You're reading: Ukrainian photographer Alina Rudya closes in on Kickstarter goal of 10,000 euros for Prypyat project

Editor's Note: With a week to go, Alina Rudya is less than 2,300 euros away from her goal of raising 10,000 euros for her Kickstarter project to photograph former residents of her hometown of Prypyat, the city closest to the Chernobyl nuclear power plant. After the 1986 explosion, the city with 50,000 residents became a ghost town.

Berlin-based Ukrainian photographer and former Kyiv Post staff writer Alina Rudya has become one of the first artists to launch a crowd-funding campaign on Kickstarter's new German site. Entitled "Prypyat mon Amour," her project will tell the stories of the citizens of Prypyat, the closest city to the Chornobyl Nuclear Power Plant. The residents were hurriedly evacuated in the wake of the Chornobyl disaster in 1986.

Read Alina Rudya’s April 22, 2011 story “Prypyat Memories” in the Kyiv Post

Rudya and her family lived in Prypyat at the time, which happened when she was only one year old. Her father, a scientist, was working overnight at the plant on April 26, 1986. Within two days of the accident, the whole town was abandoned.

Rudya first returned to her childhood home in 2011, writing about her experience in a Kyiv Post article entitled “Prypyat Memories.”

“From all the apocalyptic horror movies you’ve seen you can imagine these rows of empty houses with holes instead of windows,” she says, describing the city today. “And that’s the scary side, but if you go in spring or summer, it’s so vividly green with the flowers taking over the houses, it’s not scary at all.”

Her journey of rediscovery resulted in her “Prypyat mon Amour: Part 1” photo exhibition, which was presented at Berlin’s Sur la Montagne Gallery in 2012. The dreamlike self-portraits depict nature gradually taking over the lost city, with saplings pushing through cracks in tiled floors and overgrown greenery blocking off doorways.

Now, she hopes to raise €10,000 to fund the expansion of her work into a photo essay, which will be published in spring 2016. The timing is particularly important to Rudya, who has always dreamed of building upon her original project.

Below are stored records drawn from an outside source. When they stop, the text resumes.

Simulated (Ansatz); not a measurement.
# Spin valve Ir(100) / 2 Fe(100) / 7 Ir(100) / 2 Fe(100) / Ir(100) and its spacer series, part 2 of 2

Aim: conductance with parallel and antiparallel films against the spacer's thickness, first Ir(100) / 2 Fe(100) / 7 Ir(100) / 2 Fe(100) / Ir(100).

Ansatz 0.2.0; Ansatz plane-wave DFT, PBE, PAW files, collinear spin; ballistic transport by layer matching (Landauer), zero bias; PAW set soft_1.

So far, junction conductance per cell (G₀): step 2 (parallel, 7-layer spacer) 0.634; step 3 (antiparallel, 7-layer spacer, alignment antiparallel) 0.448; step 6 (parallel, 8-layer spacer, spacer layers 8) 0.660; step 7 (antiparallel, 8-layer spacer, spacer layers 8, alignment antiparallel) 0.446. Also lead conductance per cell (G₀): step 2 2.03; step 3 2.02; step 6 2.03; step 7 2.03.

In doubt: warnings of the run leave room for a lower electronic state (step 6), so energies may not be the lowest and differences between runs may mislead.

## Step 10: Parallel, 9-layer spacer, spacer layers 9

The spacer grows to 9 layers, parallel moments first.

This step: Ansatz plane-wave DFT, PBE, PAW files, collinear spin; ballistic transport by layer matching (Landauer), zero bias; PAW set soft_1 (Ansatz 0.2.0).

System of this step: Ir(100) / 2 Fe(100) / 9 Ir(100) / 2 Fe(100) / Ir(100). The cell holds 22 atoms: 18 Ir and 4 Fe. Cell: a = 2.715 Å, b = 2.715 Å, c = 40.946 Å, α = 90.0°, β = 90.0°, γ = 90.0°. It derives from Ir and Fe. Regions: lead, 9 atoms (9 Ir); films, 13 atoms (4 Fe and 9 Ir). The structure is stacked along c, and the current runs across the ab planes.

“I always thought I would do it someday,” she says. “With the 30th anniversary of Chornobyl arriving, I realized it’s either now or not for another 10 years.”

The money raised will be used to finance Rudya returning with fellow evacuees to the Chornobyl exclusion zone, where she intends to photograph her subjects against the backdrop of the ghost town that was once their home.

Prypyat had a population of almost 50,000 people in 1986, all of whom were displaced by the disaster. Rudya is in contact with many of her former neighbors, explaining that a large percentage of the evacuated residents resettled in Kyiv and have stayed in touch.

For Rudya, this is an intensely meaningful project, representing a milestone in both her professional and personal life.

“It’s not just important for me, but for the people who have no voice, whose stories have never been told,” she says.

Rudya has until June 21 to meet her target under Kickstarter guidelines. As of May 14 the project received just €726 out of the intended €10,000. Backers can pledge any amount of €1 or more, and will only be charged if the project succeeds in reaching its target. The eventual outcome of the project will be 150 high-quality photobooks with 80 pages of images, taken in and around Prypyat.